I don't know what the boundaries would have been during this time period, but thought I would post this here if searching for family and don't have a clue as to where they removed to. Hope this helps someone.
ITS HISTORY AND TRADITION
T. D. LONG
Tom Dean Long is prominently connected with journalism in northwestern Iowa,
being one of the owners and editors of the Manson Journal and Democrat, one
of the most popular papers of Calhoun county, comparing favorably with the
best local sheets in this section of the state in news, editorial ability and
mechanical execution. The county regards Mr. Long not only as a keen
newspaper man but also a representative citizen, whose interest in all that effects the general welfare has been of such a character as to win for him a high place in the confidence and respect of the people. There are probably few men who can lay claim to a longer line of pioneer ancestors than Mr. Long. The paternal ancestral line is traced back to Scotland, where the family was established for a number of generations. In the course of time the Long family, together with some neighbors, went to Ireland to plant the seeds of Protestantism and incidentally to establish a home. Time passed, and again the love of
adventure of the lure of pioneer life started a part of the Long family overseas. In 1720 John Long, with his wife and children, landed at Salem, Massachusetts. Here the family remained forty years, when again the pioneer fever took possession of them and the entire family moved to Shelburne, Massachusetts, which at that time was a frontier settlement, so that the Indians were for years a constant menace to the peace of the community. As time passed, the
family again turned their faces westward, seeking the open spaces, some going to western Pennsylvania, some to eastern Ohio, and in 1842 Alonzo Long went to Wisconsin, making his home near Sun Prairie, about twelve miles east of Madison.
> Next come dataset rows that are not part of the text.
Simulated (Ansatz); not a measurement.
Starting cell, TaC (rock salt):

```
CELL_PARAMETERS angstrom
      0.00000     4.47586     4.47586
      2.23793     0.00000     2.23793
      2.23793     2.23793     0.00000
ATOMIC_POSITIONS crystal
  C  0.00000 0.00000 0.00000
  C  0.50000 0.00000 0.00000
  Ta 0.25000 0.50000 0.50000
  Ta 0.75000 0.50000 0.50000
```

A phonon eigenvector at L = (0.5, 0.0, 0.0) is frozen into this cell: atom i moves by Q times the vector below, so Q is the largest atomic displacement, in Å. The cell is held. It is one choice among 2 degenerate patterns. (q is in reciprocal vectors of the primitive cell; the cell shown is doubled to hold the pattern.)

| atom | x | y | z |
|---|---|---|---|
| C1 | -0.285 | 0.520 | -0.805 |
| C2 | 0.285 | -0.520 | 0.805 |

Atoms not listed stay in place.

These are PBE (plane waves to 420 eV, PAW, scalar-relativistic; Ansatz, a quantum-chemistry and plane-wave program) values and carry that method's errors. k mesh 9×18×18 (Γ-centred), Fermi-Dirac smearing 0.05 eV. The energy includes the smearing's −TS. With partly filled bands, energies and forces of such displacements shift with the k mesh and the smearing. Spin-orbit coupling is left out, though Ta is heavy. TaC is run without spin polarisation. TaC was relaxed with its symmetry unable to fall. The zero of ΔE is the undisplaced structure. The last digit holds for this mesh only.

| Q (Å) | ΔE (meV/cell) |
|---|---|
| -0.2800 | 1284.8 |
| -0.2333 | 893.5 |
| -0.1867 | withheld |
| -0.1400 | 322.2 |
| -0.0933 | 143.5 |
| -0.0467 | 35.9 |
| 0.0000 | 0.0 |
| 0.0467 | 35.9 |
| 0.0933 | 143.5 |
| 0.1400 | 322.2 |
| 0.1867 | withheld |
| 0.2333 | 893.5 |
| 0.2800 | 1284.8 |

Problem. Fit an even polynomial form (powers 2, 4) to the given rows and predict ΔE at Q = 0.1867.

There was at that time no railroad in that section of Wisconsin and the
farmers hauled their wheat to Milwaukee, a distance of seventy miles, and as
there were no graveled roads it took a week to make the journey. The local
merchants usually made arrangements with the farmers to haul a load of merchandise for them on the return trip. That was the period of state bank currency, and when a farmer received his pay for a load of grain the only safety for him lay in spending it as soon as possible, for bank failures were numerous, and when a bank went down it carried down a lot of currency, which condition made both pioneering and farming doubly hard.
Several years before Mr. Long went to Wisconsin, Richard Dean and his family
removed to that state from near Manchester, England, and purchased a large
tract of land sixteen miles east of Madison. Mr. Dean was the father of four
sons and five daughters, of whom Mary was next to the oldest. Alonzo Long
became a frequent caller at the Dean home and in 1844 he and Mary Dean were
united in marriage. To this union were born four children, Tom Dean Long being
the youngest and the only one surviving. In 1862 Alonzo Long died, and in
1866 his widow became the wife of Nelson Bacon, who was something of a trader and had come into possession of a thousand acres of land situated in Calhoun county, Iowa. Because of possessing this land, and on account of financial conditions at Deansville, Wisconsin, the family decided to move to Iowa and start over again in a new country. They arrived in Lake City, March 18, 1868, and remained there two weeks while the household goods and other effects were being hauled from Glidden, on the Northwestern railroad, to the new home at Twin Lakes.
Through a peculiar provision of the land laws of the country, central
Calhoun county was slow in developing. The south tier of townships was settled in the early '60s by people from Cass county, Michigan. Coon river and Lake creek passed through the southwest part of the county, and along the borders of
these two streams there was an abundance of timber. Here the first settlers made their homes. The north tier of townships was divided between the proposed railroad and the homesteaders. Every odd numbered section went to the
railroad and every even numbered section was homestead land. In 1867 and 1868 the homesteads were all taken up. Thus there were settlements in the north and the south parts of the county, but the two middle tiers of townships were owned by what were known as speculators. This land lay wild for many years after both the north and south parts of the county were well settled. The Bacon land was in the middle tier of townships and so the Bacon home was four
miles from a neighbor, sixteen miles from a store and twenty miles from a mill. Their first home was built of hay and sod. Posts were set in the ground and poles laid from one to another; then across these other poles were laid.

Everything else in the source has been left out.